Search code examples
hadoopapache-sparkhadoop-yarn

Access a secured Hive when running Spark in an unsecured YARN cluster


We have two cloudera 5.7.1 clusters, one secured using Kerberos and one unsecured.

Is it possible to run Spark using the unsecured YARN cluster while accessing hive tables stored in the secured cluster? (Spark version is 1.6)

If so, can you please provide some explanation on how can I get it configured?

Update:

I want to explain a little the end goal behind my question. Our main secured cluster is heavily utilized and our jobs can't get enough resources to complete in a reasonable time. In order to overcome this, we wanted to use resources from another unsecured cluster we have without needing to copy the data between the clusters.

We know it's not the best solution as the data locality level might not be optimal, however that's the best solution we can come up for now.

Please let me know if you have any other solution as it seems like we can't achieve the above.


Solution

  • If you run Spark in local mode, you can make it use an arbitrary set of Hadoop conf files -- i.e. core-site.xml, hdfs-site.xml, mapred-site.xml, yarn-site.xml, hive-site.xml copied from the Kerberized cluster.
    So you can access HDFS on that cluster -- if you have a Kerberos ticket that grants you access to that cluster, of course.

      export HADOOP_CONF_DIR=/path/to/conf/of/remote/kerberized/cluster
      kinit sylvestre@WORLD.COMPANY
      spark-shell --master local[*]
    

    But in yarn-client or yarn-cluster mode, you cannot launch containers in the local cluster and access HDFS in the other.

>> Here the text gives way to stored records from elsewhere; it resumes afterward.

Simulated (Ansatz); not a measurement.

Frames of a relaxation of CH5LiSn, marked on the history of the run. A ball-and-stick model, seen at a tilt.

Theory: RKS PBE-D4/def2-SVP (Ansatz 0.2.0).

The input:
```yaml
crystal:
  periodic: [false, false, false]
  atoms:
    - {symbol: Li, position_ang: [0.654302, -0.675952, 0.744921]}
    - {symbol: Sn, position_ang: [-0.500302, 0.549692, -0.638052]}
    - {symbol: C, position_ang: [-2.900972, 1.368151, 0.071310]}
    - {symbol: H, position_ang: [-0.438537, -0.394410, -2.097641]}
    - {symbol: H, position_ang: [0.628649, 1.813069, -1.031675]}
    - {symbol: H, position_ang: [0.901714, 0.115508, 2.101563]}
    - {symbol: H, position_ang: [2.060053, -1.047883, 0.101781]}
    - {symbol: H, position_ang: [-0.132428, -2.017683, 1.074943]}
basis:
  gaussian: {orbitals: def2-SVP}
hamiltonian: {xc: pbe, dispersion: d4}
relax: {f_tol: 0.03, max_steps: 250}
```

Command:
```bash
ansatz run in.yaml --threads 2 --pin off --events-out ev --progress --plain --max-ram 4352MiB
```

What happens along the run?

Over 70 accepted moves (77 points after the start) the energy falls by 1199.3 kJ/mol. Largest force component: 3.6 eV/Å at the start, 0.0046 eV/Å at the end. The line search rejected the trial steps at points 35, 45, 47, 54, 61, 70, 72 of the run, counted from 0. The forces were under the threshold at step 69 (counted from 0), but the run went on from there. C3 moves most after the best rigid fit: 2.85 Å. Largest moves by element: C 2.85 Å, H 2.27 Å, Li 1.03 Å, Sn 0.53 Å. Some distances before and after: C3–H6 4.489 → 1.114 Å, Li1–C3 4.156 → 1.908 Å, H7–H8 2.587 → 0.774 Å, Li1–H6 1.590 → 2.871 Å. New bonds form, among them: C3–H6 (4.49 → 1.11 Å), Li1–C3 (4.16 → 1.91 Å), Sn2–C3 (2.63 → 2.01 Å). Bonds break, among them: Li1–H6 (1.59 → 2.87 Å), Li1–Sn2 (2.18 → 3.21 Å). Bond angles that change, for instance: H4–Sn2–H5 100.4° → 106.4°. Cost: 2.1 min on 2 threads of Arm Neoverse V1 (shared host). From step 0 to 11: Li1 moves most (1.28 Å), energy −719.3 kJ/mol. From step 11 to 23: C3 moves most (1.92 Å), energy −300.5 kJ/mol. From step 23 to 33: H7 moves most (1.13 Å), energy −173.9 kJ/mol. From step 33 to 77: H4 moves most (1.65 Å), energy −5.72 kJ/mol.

    • either you use the local core-site.xml that says that hadoop.security.authentication is simple, and you can connect to local YARN/HDFS
    • or you point to a copy of the remote core-site.xml that says that hadoop.security.authentication is kerberos, and you can connect to remote YARN/HDFS
    • but you cannot use the local, unsecure YARN and access the remote, secure HDFS

    Note that with unsecure-unsecure or secure-secure combinations, you could access HDFS in another cluster, by hacking your own custom hdfs-site.xml to define multiple namespaces. But you are stuck to a single authentication model.
    [edit] see the comment by Mighty Steve Loughran about an extra Spark property to access remote, secure HDFS from a local, secure cluster.

    Note also that with DistCp you are stuck the same way -- except that there's a "cheat" property that allows you to go from secure to unsecure.